|
About a year ago, the Microsoft
Research Speech Techology Group released the long - awaited SAPI 5.0
SDK. It was a big hit with developers -- C++ developers, that is! The
gaping omission was a COM interface to the runtime so that VB and other
COM - compliant programming environments could use it. Obviously, there
was a huge outcry from the VB development community, which has grown quite
large, and Microsoft promised that SAPI 5.1 which would have a more or
less complete COM interface. It got so bad that some enterprising developers
wrote their own COM wrappers in the interim.
Well, Microsoft delivered, and SAPI
5.1 provides everything they promised, and even more - there are even
Interop assembly interfaces to allow programming against the SDK with
C# and VB.NET. In addition, Microsoft recently presented developer-attendees
at the Los Angeles PDC 2001 with the first beta of the .NET
SAPI SDK. This marks the evolution of Microsoft's long dominant position
in speech technology, and signals that Microsoft is committed to providing
speech technology interfaces for its programming environments for the
forseeable future.
I've been involved with SAPI, off and on, since version
3.0 (that's ancient history, by Internet Standard Time). I saw the SAPI
interface, particularly combined with the ease of VB programming, as a
way to explore the creation of new and useful ways to interact with the
PC. Not only because I've always been fascinated by voice technologies,
but also because my son, Andrew, who is now 13, has autism. If you know
anything about autism and related disorders, then you know that often
the speech-language processing centers of the brain in autistic individuals
don't develop at the same rate as other areas of the brain. The result
can often be language / communication related learning disabilities. Many
autistics never speak at all. In Andrew's case, he can talk just fine,
although his pronunciation especially with "L's" and "R's"

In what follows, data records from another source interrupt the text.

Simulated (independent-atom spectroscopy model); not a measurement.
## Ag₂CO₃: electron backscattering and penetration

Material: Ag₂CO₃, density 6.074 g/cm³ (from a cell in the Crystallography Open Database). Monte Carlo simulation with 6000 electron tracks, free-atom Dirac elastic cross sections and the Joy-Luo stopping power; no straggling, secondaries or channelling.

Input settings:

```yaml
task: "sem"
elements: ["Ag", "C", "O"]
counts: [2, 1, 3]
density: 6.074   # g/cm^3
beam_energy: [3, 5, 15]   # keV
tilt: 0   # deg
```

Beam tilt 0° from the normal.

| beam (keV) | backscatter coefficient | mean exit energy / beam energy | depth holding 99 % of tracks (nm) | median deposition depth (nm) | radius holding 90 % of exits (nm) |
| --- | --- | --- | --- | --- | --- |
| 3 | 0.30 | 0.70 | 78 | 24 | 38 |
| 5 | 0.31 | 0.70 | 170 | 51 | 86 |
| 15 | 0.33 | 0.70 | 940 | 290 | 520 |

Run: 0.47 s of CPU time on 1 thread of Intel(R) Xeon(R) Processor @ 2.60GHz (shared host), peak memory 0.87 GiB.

still needs some work.. Yet it's difficult for him to piece together more
than a few words at a time. This obviously is one of the major causes
of social distress, as he'd love to play more with the rest of the kids,
but he's often unable to express himself properly, and as a result, some
kids who haven't had this explained to them may think he's "strange".
I think this is partly a biochemical thing - we've noticed that if he
is sick or very excited, that suddenly the connections in the brain seem
to improve and he's able to express himself better with language.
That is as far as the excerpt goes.